For some reason each host needs to have search cluster.local on each nodes /etc/resolv.conf. This entry is set by installer, but resolv.conf if rewritten always on VM restart.

If you need to restart VMs or for some other reason you get this errors message during build.

Pushing image docker-registry.default.svc:5000/test/test:latest ...
Registry server Address:
Registry server User Name: serviceaccount
Registry server Email: serviceaccount@example.org
Registry server Password: «non-empty»
error: build error: Failed to push image: Get https://docker-registry.default.svc:5000/v1/_ping: dial tcp: lookup docker-registry.default.svc on 192.168.122.48:53: no such host

Then you should run this (on hypervisor)

[root@CentOS-73-64-minimal hetzner-ocp]# ansible-playbook /root/hetzner-ocp/playbooks/fixes/resolv_fix.yml

NOTE: This fix is lost if VM is restarted. To make persistent change, you need to do following on all nodes.

  1. ssh to host
  2. vi /etc/NetworkManager/dispatcher.d/99-origin-dns.sh
  3. Add below line after line 113
echo "search cluster.local" >> ${NEW_RESOLV_CONF}

Save and exit and then restart NetworkManager with following command

systemctl restart NetworkManager

Docker fails to write data to disk

Directory permission and SELinux magic might not be setup correctly during installation. If that happens you will encounter Error 500 during build. If you experience that error, should verify error from docker-registry pod.
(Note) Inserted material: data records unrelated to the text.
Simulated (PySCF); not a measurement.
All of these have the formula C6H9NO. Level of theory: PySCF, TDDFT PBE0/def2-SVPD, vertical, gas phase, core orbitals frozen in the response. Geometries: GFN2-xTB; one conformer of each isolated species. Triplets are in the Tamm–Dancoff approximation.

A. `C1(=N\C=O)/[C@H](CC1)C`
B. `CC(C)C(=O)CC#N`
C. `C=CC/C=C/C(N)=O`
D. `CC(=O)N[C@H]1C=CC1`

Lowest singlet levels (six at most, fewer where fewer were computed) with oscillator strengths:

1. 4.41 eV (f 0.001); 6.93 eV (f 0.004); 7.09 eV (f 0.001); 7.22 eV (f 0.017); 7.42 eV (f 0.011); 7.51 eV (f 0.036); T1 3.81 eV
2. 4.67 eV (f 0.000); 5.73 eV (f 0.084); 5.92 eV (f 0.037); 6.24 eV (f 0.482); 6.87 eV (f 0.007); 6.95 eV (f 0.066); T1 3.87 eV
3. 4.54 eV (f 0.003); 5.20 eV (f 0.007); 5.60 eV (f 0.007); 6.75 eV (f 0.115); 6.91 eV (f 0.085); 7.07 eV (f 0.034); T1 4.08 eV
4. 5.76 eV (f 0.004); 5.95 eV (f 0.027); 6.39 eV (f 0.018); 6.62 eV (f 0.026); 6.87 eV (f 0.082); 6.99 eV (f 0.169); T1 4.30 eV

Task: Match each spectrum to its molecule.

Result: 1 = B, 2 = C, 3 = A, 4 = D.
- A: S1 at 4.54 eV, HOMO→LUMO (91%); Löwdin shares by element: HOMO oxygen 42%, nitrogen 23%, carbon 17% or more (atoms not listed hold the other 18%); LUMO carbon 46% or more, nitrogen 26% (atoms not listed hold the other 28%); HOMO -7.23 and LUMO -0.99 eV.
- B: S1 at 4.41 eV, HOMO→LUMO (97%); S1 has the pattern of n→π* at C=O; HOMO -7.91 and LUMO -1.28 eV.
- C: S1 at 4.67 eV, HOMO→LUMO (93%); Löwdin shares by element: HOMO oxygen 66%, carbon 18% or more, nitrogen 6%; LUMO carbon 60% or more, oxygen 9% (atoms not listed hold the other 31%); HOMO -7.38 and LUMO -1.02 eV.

You can get logs from docker registry with this command from master01 host

[root@CentOS-73-64-minimal hetzner-ocp]# ssh master01
[root@localhost ~]# oc project default
[root@localhost ~]# oc logs dc/docker-registry

If you have 'permission denied' on registry logs you need to run following playbook on hypervisor and restart registry pod

Playbook for fixing permissions

[root@CentOS-73-64-minimal hetzner-ocp]# ansible-playbook /root/hetzner-ocp/playbooks/fixes/registry_hostpath.yml

Restart docker-registry pod

[root@CentOS-73-64-minimal hetzner-ocp]# ssh master01
[root@localhost ~]# oc delete po -l deploymentconfig=docker-registry

OCP installation fails due access denied

Sometimes OCP installation fails do master access denied problems. In that case you might see error message like following.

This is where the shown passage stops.